How do you keep data consistent in eventually consistent systems?
Back-End Developer
answer
In distributed systems, ensure data consistency by designing around eventual consistency: model clear ownership, use idempotency keys, and apply sagas (TCC/compensation) instead of distributed locks. Persist events with the outbox pattern and deliver via exactly-once semantics at the application layer (dedup + retries). For reads, combine quorum/read-repair with versioning (ETags, vector/Lamport clocks). Where conflicts are expected, use CRDTs. Monitor invariants with audits and drift alarms.
Long Answer
Distributed systems trade instantaneous agreement for availability and scale; your job is to deliver data consistency and integrity over time without blocking the world. That means making writes safe, reads honest about staleness, and conflicts deterministic.
1) Model boundaries and ownership
Start with clear data domains and a single writer per aggregate. Cross-service updates flow by events, not in-place remote writes. This shrinks contention and clarifies who resolves conflicts. Use stable keys, immutable events, and append-only logs so history is auditable.
2) Idempotency, retries, and dedup
Networks fail; clients retry. Every mutating request carries an idempotency key so the handler can upsert once. Keep a dedup store keyed by (operation, key, idempotency_id) with result hashes and expiry. Return the same outcome on replay. This is your real “exactly once.”

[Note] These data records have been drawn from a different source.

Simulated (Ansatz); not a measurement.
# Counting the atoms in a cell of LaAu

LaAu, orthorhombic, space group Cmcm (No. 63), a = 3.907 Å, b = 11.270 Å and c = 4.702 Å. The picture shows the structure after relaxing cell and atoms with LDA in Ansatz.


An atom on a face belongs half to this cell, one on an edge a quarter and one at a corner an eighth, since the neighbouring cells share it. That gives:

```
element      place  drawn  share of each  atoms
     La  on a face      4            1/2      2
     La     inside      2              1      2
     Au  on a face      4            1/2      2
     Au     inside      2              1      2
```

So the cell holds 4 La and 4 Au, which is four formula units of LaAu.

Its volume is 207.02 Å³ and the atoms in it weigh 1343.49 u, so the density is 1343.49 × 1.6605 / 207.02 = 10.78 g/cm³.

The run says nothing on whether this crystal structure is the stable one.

3) Transactional messaging: outbox/inbox
Use the outbox pattern: commit business state and an event in the same DB transaction; a dispatcher relays the event to Kafka/SNS and marks it sent. Consumers keep an inbox table to dedup deliveries. This avoids the “write DB then maybe publish” split-brain that creates ghosts or missing updates.
4) Sagas over 2PC
Avoid distributed 2PC. Use sagas: a series of local transactions with compensation if a later step fails (e.g., release inventory, refund payment). For stronger guarantees, apply TCC (try-confirm-cancel) with hold/confirm timeouts and fencing tokens to prevent stale confirms. Persist saga state for replay and idempotent compensation.
5) Concurrency control and guards
Protect invariants with optimistic concurrency (row/version/ETag) and reject stale writes. For shared resources, use logical leases + fencing tokens issued by a sequencer (ZK/etcd). Avoid naïve Redis locking (split brain). When you must serialize, constrain scope and timeout aggressively.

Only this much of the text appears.